According to September 2014 data from the Bureau of Labor Statistics (BLS), fatal transportation incidents were down 10 percent in 2013, but still accounted for about two out of every five fatal work injuries in 2013. Of the 1,740 transportation-related deaths last year, nearly three out of every five (a total of 991) involved motorized land vehicles.

With billions of dollars being diverted to these accidents and their aftermath, we asked Jack Hanley, executive director of the Network of Employers for Traffic Safety (NETS) about the business case for eliminating accidents. He explains that in the past, most businesses would not require an economic analysis in order to approve safety programs or initiatives. “But today, we’re not seeing that automatic OK when it comes to initiatives that will improve road safety,” says Hanley.

Leaders require cost/benefit information. As a result, companies are being forced to develop the rationale for driving safety programs. In some cases, that only happens after the accounting department starts looking into the real cost of repeated accidents, even those that involve only “bent metal” and no personal injury.

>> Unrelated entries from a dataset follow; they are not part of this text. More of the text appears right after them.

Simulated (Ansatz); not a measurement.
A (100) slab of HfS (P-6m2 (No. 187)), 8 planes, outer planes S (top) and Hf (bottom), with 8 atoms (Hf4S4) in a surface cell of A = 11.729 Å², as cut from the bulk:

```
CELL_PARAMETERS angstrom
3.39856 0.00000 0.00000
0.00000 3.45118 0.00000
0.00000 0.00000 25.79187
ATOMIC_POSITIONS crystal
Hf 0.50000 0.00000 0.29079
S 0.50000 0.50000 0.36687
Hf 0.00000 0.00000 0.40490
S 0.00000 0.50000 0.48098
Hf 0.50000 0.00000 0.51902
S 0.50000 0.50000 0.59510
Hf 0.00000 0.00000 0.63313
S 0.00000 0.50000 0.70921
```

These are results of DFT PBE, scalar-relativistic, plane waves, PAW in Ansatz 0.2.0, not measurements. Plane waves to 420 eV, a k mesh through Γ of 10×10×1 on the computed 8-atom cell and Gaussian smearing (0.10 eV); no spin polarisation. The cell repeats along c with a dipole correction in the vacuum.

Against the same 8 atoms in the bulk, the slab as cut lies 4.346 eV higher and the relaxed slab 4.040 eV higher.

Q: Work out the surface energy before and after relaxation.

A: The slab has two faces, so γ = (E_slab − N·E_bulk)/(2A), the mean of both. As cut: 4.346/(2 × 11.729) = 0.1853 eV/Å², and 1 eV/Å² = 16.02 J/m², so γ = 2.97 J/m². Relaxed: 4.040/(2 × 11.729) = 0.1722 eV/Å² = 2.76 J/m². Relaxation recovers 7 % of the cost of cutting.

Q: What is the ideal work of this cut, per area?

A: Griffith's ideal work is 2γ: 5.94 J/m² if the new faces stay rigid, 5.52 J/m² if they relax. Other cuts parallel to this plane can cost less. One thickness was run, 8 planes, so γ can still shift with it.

At an average company, 20 percent of vehicles will be involved in a crash in any given year, says Hanley. Using the government’s estimate of $16,000 for a no-injury accident, the cost for a business with a fleet of 20 vehicles would be $64,000, assuming that 20 percent, or four vehicles, were involved in a collision.

Business owners are often shocked when they calculate how much product they have to produce to pay for vehicle accidents. But those employers who decide to take safe driving practices seriously not only protect the safety of their workers, but the help to protect their company’s bottom line as well.